Test window spanning BOTH monitors

If I have my test window spanning both monitors and invoke the call to InvertRect+HiliteMode, I see the highlighted area with no artifacts on the internal video side but I see the highlighted area with artifacts on the PDQ+ side.

Stepped Through Debugger

I stepped through what's happening inside InvertRect with MacsBug for the following four scenarios:

a.) Internal Video and InvertRect without HiliteMode set
b.) Internal Video and InvertRect with HiliteMode set
c.) PDQ+ and InvertRect without HiliteMode set
d.) PDQ+ and InvertRect with HiliteMode set

All four paths end up calling RgnBlt but diverge after that.

For paths A and B which are for the internal video, once it calls RgnBlt I see it branch and go to a very different address range and continue there. The code path taken is slightly different depending on whether HiliteMode is set. But eventually it blits the image and all is good.

For paths C and D which are for the PDQ+, once it calls RgnBlt, it stays within the same general address range as the RgnBlt. The code path taken is different depending on whether HiliteMode is set. Path C (no HiliteMode) results in the correct image. But path D (HiliteMode) causes a render with artifacts.

My assumption here is that RgnBlt has been patched with the PDQ+ present in the machine. The first few instructions in the patch RgnBlt determine whether the device is the one with the PDQ+ or not. If not, it jumps back to the original non-patched RgnBlt. That's my guess. Edit: confirmed, the call's location changes if the card is present.

Instructions Before the Artifacts Show Up

Screenshot from my phone of the instructions executed right before the artifact filled region appears on the screen. The operation in red is the one that looks like generates the blit.

Current Status

At this point it looks like it's an issue in the card. This issue happens with or without acceleration but only under 24 bit color. Given acceleration does not change the behavior, I believe something's going on with the SMT-02 chip, not the SQD-01 chip.

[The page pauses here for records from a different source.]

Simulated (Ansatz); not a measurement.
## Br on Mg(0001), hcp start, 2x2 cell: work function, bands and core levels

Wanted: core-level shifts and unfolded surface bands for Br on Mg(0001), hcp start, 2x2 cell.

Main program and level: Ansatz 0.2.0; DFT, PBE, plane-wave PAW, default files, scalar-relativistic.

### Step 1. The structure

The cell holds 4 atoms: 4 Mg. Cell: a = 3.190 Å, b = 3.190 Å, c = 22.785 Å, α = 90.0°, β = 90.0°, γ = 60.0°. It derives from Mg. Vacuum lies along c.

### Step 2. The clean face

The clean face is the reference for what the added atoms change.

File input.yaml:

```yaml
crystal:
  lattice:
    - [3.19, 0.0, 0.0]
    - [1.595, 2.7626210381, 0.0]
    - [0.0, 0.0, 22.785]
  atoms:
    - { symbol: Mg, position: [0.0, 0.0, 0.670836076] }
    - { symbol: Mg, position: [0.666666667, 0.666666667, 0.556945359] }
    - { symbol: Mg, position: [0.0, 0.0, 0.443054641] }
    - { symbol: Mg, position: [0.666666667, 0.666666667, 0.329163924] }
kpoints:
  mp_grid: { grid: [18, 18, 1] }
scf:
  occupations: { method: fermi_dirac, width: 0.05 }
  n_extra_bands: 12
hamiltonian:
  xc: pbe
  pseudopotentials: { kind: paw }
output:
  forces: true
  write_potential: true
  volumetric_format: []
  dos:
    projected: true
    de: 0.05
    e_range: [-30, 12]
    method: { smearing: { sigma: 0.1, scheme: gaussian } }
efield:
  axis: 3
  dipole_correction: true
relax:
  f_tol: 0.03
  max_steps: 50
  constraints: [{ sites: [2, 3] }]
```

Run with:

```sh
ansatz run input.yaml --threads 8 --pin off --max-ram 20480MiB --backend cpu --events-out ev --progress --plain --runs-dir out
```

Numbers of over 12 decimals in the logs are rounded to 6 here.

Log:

The PDQ+ board layout and design is extremely similar to the Spectrum 24 Series IV and Spectrum 24 Series V. I have mapped out a lot of those two boards (series IV and V). Based on that mapping, I don't really see anything that would be instruction specific with regards to traces on the video card.

I would not suspect a VRAM issue as everything seems fine except for things with the HiliteMode set.

Trying to figure out what could cause a single operation (that I'm aware of) to be busted like this. Next step, look through the patched RgnBlt and see if that gives me any insight.

MacOSMonkey · Jul 6, 2024

Interesting trace. Based on the code you are showing, it looks like it could be accelerator code to me.

There are 3 possible clues:
1. D5/D6 have what appear to be Thunder/PDQ+ super-slot addresses for a card in Slot E. Is the card in Slot $E? For QD (or accelerator) operations, there is always going to be source and destination addresses in a QuickDraw transfer. And, using data registers would be the most efficient way to do the setup for an external device.
2. It must be some kind of overwrite op (like hilite, region op, etc.) because D5/D6 are the same (if they happen to be source/destination, which they probably are -- but can calculate/verify that value in your program before you attempt the operation).
3. It looks like a setup and go model. Loads a bunch of params and then executes at which point you see the failure. If the problem is happening on the MOVE D7 instruction, then that is the go command and command register, which also possibly tells you some stuff about Squid (if acceleration is running). Otherwise...?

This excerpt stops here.